At first Octane provided useful focus for the engine developers, highlighting areas that needed improvement. But, just as with SunSpider before it, Google has found that optimizations have been developed to boost Octane even if it hurts other scenarios. Once again, the desire to get the highest score possible has come at the expense of developing a better scripting engine. With all browsers now fast at Octane—Edge is a little ahead of Chrome, which is a little ahead of Firefox—Google has chosen to retire the benchmark.
This habit of gaming benchmarks into uselessness is as old as benchmarking itself. Some benchmarks, such as the SPEC CPU integer and floating point benchmarks, have rules for which compiler optimizations are permitted; they have to be applicable to “a class of problems […] larger than the SPEC benchmarks themselves” in an attempt to prohibit compiler vendors including optimizations that are good for SPEC and nothing else. This has not prevented extremely specific optimizations being used in the past. But browser benchmarks, which have no rules on which scores are and aren’t “official” lack even this kind of control.

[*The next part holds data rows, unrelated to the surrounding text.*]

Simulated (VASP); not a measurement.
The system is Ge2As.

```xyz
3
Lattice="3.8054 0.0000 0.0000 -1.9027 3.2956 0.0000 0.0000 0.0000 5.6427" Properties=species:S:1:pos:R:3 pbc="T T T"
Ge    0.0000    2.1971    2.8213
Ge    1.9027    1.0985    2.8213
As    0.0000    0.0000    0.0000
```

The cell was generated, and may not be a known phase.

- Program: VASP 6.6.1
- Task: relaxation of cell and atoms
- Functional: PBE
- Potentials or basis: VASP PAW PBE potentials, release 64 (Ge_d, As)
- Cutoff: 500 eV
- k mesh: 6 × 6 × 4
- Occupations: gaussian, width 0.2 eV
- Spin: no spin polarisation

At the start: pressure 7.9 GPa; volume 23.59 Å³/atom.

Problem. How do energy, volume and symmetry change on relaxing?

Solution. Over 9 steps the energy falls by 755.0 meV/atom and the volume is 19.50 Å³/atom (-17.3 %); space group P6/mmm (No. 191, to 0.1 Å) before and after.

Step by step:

In spite of the problems, the desire to benchmark and have repeatable, objective measures of performance won’t go away. As new benchmarks are developed, we’d expect the cycle to repeat itself; first they provide a useful target for improved performance, but then they become the primary goal. Real-world testing of the kind Google performs acts as a useful backstop, discouraging the company from doing anything that’s detrimental to the Web at large, but the incentive to skew things will never disappear completely.